I of course understand what a passive pre-amp is, I currently use one and have had others. However, when you state that it adds gain, guess what, it is no longer a passive pre-amp. Any kind of gain stage makes it into a standard active pre-amp and no longer a passive. If you are using it without gain you are using it passive.
To quote Arek Kallas, one of the true expert designers in the field, offering some of the best passive pre-amps and attenuators in the world, when you add a gain stage, "In fact it will be an active preamp".
Further more, to add gain does require some type of power. It can't add gain (amplification) without it. So in passive mode it is basically an attenuator and to add gain requires some kind of power (it cannot get louder without a power source). Therefore what is being referred to as gain is in fact more attenuation. With a pure passive, at no attenuation the full input signal is being passed to the amplifier, attenuation actually cuts this signal back to control the volume you hear. Usually with some type of resistors put in line. Less volume equates to larger attenuation resistors. The volume control actually moves different resistors in and out of line with the source signal.

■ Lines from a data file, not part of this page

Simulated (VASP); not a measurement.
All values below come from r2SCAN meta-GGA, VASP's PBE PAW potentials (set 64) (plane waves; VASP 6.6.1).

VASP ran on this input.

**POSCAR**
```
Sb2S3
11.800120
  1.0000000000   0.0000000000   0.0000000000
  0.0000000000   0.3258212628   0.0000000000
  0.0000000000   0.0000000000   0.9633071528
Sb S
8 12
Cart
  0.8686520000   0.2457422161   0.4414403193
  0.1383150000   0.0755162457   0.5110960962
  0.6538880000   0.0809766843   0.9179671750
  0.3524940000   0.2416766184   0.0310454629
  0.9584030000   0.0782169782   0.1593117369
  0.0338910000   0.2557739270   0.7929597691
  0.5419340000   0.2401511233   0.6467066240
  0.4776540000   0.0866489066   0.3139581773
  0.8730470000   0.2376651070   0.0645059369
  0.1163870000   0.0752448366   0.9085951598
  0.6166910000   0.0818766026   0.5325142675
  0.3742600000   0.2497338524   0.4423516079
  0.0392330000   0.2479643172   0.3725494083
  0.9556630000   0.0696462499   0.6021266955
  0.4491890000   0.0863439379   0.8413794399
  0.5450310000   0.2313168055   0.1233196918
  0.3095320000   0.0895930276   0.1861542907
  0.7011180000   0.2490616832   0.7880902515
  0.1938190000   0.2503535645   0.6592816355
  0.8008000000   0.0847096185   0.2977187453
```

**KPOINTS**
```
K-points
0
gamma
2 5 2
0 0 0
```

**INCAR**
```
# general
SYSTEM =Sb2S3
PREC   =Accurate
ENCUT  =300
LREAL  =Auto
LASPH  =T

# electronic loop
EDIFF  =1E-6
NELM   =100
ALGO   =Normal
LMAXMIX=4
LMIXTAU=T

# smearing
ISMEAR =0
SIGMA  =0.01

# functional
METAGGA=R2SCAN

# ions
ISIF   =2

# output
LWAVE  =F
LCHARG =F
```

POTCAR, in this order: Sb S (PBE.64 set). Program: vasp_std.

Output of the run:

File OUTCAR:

To summarize, you cannot add gain (amplification) without power and adding true gain in fact changes the pre-amp to an active pre-amp, no longer a passive. This has been fully described to me by two of the foremost experts in the field; Arek Kallas, owner of Hattor Audio and Khozma Acoustic and my personal friend EJ Sarmento, owner of Wyred 4 Sound (designer and builder of the world renowned STP-SE Stage 2), SST, Carver and others.